The truly unique premise, coupled with stunning graphics and exciting gameplay, makes Giants: Citizen Kabuto one of the best action games in years.
Imagine what would happen if Salvador Dali decided to design a computer game after an all-night marathon of watching cartoons, monster movies, and pro wrestling. Then you'd start to get an idea of Giants: Citizen Kabuto, one of the most wildly imaginative, funny, and enjoyable action games to date. Actually, to simply call it an action game would be to do it an injustice. While it's played from a first- or third-person perspective in the fashion of a typical shooter, the game also has resource-gathering and base-building elements that are similar to those in real-time strategy games. These elements are linked together by the game's distinctly stylish and goofy sensibility, which is immediately likeable and entertaining. While Giants does have a few problems, you'll certainly want to look past these since the game itself is so inventive and so much fun.

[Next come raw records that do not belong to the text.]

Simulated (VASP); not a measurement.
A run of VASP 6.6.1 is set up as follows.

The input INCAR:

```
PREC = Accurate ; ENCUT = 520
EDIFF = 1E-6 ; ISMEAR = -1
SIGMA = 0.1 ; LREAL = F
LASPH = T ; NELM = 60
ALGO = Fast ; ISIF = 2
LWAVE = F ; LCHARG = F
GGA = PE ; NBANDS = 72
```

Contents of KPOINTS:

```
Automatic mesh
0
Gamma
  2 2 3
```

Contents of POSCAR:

The game's action is set on the Island, a planetoid hurtling through space. It is covered with lush, tropical islands and brilliant azure seas and is at least a temporary home to numerous strange creatures, including the game's three playable races. These are so different that they can make Giants seem like at least three different games in one. First, there are the Meccaryns, or Meccs, who were swallowed by a giant space fish while heading to a vacation planet and then unceremoniously defecated onto the Island. They have access to a full range of traditional shooter weaponry such as machine guns, missiles, sniper rifles, grenades, and more. Meccs also have special backpacks, including a default jetpack that lets you fly short distances before having to recharge. For higher flying, there's a gyrocopter that can be piloted by one Mecc while you carry others in multiplayer mode.
Whereas the Meccs use high technology, the nymphlike Sea Reapers rely on mystical powers. Delphi, their princess, wields a sword plus various bows for long-range attacks, but her real power comes from her spells. For instance, her teleport spell not only instantly moves Delphi to another location, but it also creates stationary clones to confuse the enemy. The slow-time spell temporarily decreases the movement and attack speed of creatures caught in its sphere of influence. These are just a couple of the many imaginative Sea Reaper spells. The Sea Reapers also have a jetski vehicle, which you'll have to race around on in several misssions.
The third playable character is Kabuto, a Sea Reaper experiment gone awry, who uses his massive size as a weapon. Instead of spells or gadgets, he lashes out with pro-wrestling-style moves. Using a special adrenaline boost, Kabuto lets loose with elbow drops, foot stomps, cannonballs, and the butt flop ("like the body slam, but with less dignity," according to the game's funny manual). Kabuto can also make missile weapons out of handy objects, like boulders - or even Sea Reaper guards. In a laudably bizarre twist, Kabuto can also use a special gemstone, like a magnifying glass, to focus the sun's rays and scorch anyone in his path. Furthermore, you actually have an option to view the game from inside Kabuto's mouth or from beneath Kabuto's foot, in case you want a very close look at the carnage.
A gameplay element that sets Giants apart from other shooters is its incorporation of base-building and resource-collecting elements from real-time strategy games. There are two basic resources - Smarties and Vimps - which are two of the many indigenous life forms on the Island. Smarties are little munchkinlike fellows with oversized heads, and they act as workers; Vimps are lumbering alien cattle. The economics of these resources is different for each of the three playable races. Meccs gather Smarties to build their bases, including workshops, gift shops (armories), command centers, perimeter defenses, and so forth. They gather Vimps to feed the Smarties and keep them working. Sea Reapers surround Smarties with magical bubbles and lead them back to the sea to create their bases while gathering Vimp souls for more energy. Kabuto has no need for a base and simply eats Vimps and Smarties; the former restores health while the latter lets Kabuto lay miniature offspring that fight along with him. To save meat for when he might need a health boost later, Kabuto can skewer creatures on his horns.
Fortunately, the base building and resource collecting is subservient to the wild combat action, and it's very easy to learn and control. Unlike in many real-time strategy games, you never feel like a harried bureaucrat when playing Giants. In fact, given the perspective of the game, the base building actually seems very different than in most real-time strategy games, as you can actually walk around in your base and look through and fire remote turrets.